Galesville, Maryland

Story Narrative:

Screenshot from video documentary on Galesville Rosenwald School, showing an African American woman wearing glasses and a black-and-white top.

Residents of Galesville, Maryland reminisce about attending Galesville's Rosenwald School, which operated from 1929 to 1956. Made possible by a grant from Julius Rosenwald, who funded up to half the cost of building schools for low-income communities, the school was opened to replace the segregated schoolhouse that had burned down the year before. It closed in 1956, when local students were bussed elsewhere, but remains a fixture in the community as the Galesville Community Center.

Speaker 1: The school was built in 1929, as a one room school and..

Speaker 2: [0:16] I enjoyed the school more about being the community. So in that it for the school cause I learned more about it. Since I were coming back and be a member of that community. then I was in school.

Speaker 3: [0:30] . . . because there was a lot of entertainment going on here. Where we didn't have other places to go, you know, to do this.
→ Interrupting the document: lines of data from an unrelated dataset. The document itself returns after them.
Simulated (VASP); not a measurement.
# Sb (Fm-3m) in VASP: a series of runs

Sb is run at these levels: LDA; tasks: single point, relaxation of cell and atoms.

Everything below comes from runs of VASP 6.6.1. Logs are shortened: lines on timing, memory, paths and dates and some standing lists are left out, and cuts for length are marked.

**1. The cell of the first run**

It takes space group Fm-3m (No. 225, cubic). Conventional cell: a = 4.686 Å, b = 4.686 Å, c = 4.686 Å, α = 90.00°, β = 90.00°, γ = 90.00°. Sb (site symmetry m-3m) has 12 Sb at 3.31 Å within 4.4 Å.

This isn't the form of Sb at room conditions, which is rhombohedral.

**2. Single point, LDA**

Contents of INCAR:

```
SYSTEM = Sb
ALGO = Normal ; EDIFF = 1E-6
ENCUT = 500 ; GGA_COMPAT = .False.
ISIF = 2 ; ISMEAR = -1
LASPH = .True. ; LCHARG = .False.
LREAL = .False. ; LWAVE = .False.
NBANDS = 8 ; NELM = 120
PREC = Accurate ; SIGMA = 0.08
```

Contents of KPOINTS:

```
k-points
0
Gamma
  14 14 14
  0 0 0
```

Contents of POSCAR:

Speaker 4: [0:40] We can help somebody else that might need help, to become

Speaker 5: [0:46] And I thank God for that.

Speaker 6: [0:51] I had Ms. Merrit Gray.

Speaker 7: [0:53] Who would in the winter time, Would make soup. For lunch, for the kids. On the potbelly stoves, so you know!

Speaker 8: [1:05]  Ms. Samson was her name. But she was subdued most time. Novine Holt. She was a teacher. I had, let's see, Light. Our teachers that went, Brown was her name. I had Ms. Brown It was exciting. She was able to have somewhere to go right here in the village where we could walk Everybody didn't have a car. And we just enjoyed each other, whatever it was held here. You know, we used to have a dance here, have a little band and..

Speaker 9: [1:45] We had a two room school. So you had first, second and third and then you have fourth, fifth and sixth.

Multiple speakers: [1:50] That view could be right there. It was one in this one. and one on the other side and that one stove kept the whole building alive.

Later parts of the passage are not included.